German Jewish Refugee Rabbis and the American Synagogue

Cornelia Wilhelm
Neuere und Neueste Geschichte, Ludwig-Maximilians-Universität München

This paper explores the experience of German refugee rabbis across the religious spectrum and their encounter with the world of the American synagogue, its organizational structures and patterns, and the voluntary nature of American Judaism. Based on extensive data I have collected in a digital Humanities database and archival materials in Germany and the United States, I will evaluate the migration and resettlement of various refugee rabbis and evaluate the impact of their émigré status on their careers and professional lives in the United States. In this way, I hope to delineate and explain how such figures adapted to and helped shape the American synagogue (in contradistinction to the traditional European kehillah-style communal structure) and the rabbinic profession, including their newfound political and business roles as American rabbis as well as the difficulties and challenges they encountered with respect to the religious movements of American Judaism.
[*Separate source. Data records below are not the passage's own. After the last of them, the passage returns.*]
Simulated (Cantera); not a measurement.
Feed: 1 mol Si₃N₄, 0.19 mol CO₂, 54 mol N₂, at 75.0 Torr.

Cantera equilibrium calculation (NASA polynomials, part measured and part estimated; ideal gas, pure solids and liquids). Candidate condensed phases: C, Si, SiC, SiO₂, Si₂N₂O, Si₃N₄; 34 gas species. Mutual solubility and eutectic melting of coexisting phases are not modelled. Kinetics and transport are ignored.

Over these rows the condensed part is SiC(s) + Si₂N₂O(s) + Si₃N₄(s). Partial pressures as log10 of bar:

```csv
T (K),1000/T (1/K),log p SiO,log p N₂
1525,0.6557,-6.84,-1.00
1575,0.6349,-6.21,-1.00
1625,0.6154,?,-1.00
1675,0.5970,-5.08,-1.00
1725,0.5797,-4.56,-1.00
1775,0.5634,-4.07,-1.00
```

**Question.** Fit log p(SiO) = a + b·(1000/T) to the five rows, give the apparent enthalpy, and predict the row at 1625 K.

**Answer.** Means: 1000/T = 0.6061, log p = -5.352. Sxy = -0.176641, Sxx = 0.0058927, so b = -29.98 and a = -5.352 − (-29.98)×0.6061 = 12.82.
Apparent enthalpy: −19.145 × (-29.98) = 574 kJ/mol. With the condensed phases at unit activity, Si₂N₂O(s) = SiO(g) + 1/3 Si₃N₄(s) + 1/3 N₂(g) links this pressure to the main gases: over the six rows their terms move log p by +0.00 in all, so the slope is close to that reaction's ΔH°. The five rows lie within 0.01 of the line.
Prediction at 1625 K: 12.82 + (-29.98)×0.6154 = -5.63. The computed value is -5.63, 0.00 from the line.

In sum, this paper will highlight the profile of German-American refugee rabbis as a specific migrant group, particularly the characteristics and variables that distinguished them from American-trained rabbis. It will emphasize the refugee rabbis’ dedication to Jewish scholarship, innovations in liturgical practice, including efforts to create worship opportunities designed to appeal to families, and involvement with religious youth and summer camp activities. It will also explore the relationship these individuals carved out in the post-Holocaust era with their former communities in Europe, thus highlighting the rabbis’ transnational role as interlocutors and educators attuned to world Jewry’s and Germany’s sensitive encounter with a mutual past.